Python – Relative imports for the billionth time

importpythonpython-packagingrelative-importrelative-path

I've been here:

and plenty of URLs that I did not copy, some on SO, some on other sites, back when I thought I'd have the solution quickly.

The forever-recurring question is this: how do I solve this "Attempted relative import in non-package" message?

ImportError: attempted relative import with no known parent package

I built an exact replica of the package on pep-0328:

package/
    __init__.py
    subpackage1/
        __init__.py
        moduleX.py
        moduleY.py
    subpackage2/
        __init__.py
        moduleZ.py
    moduleA.py

The imports were done from the console.

I did make functions named spam and eggs in their appropriate modules. Naturally, it didn't work. The answer is apparently in the 4th URL I listed, but it's all alumni to me. There was this response on one of the URLs I visited:

Relative imports use a module's name attribute to determine that module's position in the package hierarchy. If the module's name does not contain any package information (e.g. it is set to 'main') then relative imports are resolved as if the module were a top level module, regardless of where the module is actually located on the file system.

The above response looks promising, but it's all hieroglyphs to me. So my question, how do I make Python not return to me "Attempted relative import in non-package"? has an answer that involves -m, supposedly.

Can somebody please tell me why Python gives that error message, what it means by "non-package", why and how do you define a 'package', and the precise answer put in terms easy enough for a kindergartener to understand.

Best Answer

Script vs. Module

Here's an explanation. The short version is that there is a big difference between directly running a Python file, and importing that file from somewhere else. Just knowing what directory a file is in does not determine what package Python thinks it is in. That depends, additionally, on how you load the file into Python (by running or by importing).

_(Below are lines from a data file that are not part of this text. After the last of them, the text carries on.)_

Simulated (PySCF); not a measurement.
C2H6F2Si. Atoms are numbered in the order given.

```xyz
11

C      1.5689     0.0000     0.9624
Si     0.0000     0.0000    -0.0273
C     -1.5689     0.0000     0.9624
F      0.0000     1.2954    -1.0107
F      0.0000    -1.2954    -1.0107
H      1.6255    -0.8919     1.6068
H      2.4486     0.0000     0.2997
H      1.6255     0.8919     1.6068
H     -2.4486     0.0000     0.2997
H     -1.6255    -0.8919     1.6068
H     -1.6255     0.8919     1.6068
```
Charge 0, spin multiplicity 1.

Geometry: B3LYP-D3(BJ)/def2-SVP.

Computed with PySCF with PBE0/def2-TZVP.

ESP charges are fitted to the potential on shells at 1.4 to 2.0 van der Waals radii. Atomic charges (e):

There are two ways to load a Python file: as the top-level script, or as a module. A file is loaded as the top-level script if you execute it directly, for instance by typing python myfile.py on the command line. It is loaded as a module when an import statement is encountered inside some other file. There can only be one top-level script at a time; the top-level script is the Python file you ran to start things off.

Naming

When a file is loaded, it is given a name (which is stored in its __name__ attribute). If it was loaded as the top-level script, its name is __main__. If it was loaded as a module, its name is the filename, preceded by the names of any packages/subpackages of which it is a part, separated by dots.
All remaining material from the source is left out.